High cost of DFT evaluation: S.U.N. metrics require DFT calculations to verify stability, which is computationally expensive for large-scale evaluations.
Unexplored conditional generation: Only unconditional generation is demonstrated. Property-conditioned generation for practical applications (e.g., target bandgap, solubility) has not yet been verified.

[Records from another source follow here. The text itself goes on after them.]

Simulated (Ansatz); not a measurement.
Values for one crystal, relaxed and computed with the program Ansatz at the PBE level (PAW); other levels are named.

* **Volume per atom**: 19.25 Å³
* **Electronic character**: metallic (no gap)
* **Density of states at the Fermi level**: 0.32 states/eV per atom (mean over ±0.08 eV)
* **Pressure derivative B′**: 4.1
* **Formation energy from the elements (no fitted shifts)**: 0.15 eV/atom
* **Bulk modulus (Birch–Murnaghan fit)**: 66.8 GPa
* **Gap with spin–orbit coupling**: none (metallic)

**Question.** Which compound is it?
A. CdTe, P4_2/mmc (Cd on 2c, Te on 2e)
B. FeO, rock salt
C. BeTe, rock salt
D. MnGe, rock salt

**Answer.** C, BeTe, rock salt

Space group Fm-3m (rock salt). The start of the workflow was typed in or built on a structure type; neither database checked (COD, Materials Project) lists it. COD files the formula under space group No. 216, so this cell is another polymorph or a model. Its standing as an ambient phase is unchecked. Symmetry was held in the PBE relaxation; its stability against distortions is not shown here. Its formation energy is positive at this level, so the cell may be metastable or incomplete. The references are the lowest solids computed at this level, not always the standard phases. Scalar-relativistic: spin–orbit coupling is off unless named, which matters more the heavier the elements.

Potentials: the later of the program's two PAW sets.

Molecular diffusion models: EDM (Hoogeboom et al., 2022) diffuses over the joint manifold of atomic types + coordinates; GeoLDM (Xu et al., 2023) introduces molecular latent diffusion; EQGAT-diff (Le et al., 2024) utilizes equivariant graph attention. ADiT avoids complex multi-manifold diffusion through a unified latent space.
Crystal generation: CDVAE (Xie et al., 2022) pioneered crystal VAE + diffusion; DiffCSP (Jiao et al., 2023) and FlowMM (Miller et al., 2024) improved generation over crystal manifolds. ADiT achieves unified molecule-crystal generation for the first time.
Diffusion Transformer: DiT (Peebles & Xie, 2023) replaces U-Net with a Transformer in image generation; Latent Diffusion (Rombach et al., 2022) introduces the two-stage paradigm. ADiT successfully transfers these concepts to 3D atomic systems.
Transformers in scientific machine learning (SciML): Recent works (e.g., Liao & Smidt, 2023; Duval et al., 2023) have begun to explore the potential of standard Transformers in atomic system modeling. ADiT validates the feasibility of this direction for generative tasks.

Rating¶

Novelty: ⭐⭐⭐⭐ — First to unify molecule and crystal generation. Although the latent diffusion concept is borrowed from the image domain, transferring it to atomic systems represents a methodological contribution.
Experimental Thoroughness: ⭐⭐⭐⭐ — Three datasets + DFT validation + scaling law analysis + efficiency comparison, presenting a comprehensive evaluation.
Writing Quality: ⭐⭐⭐⭐⭐ — Clear motivation, rigorous method description, and high-quality figures/tables; a solid output from Meta FAIR.
Value: ⭐⭐⭐⭐ — Points out the direction for chemical generation foundation models; the unified framework and scalability analysis possess long-term value.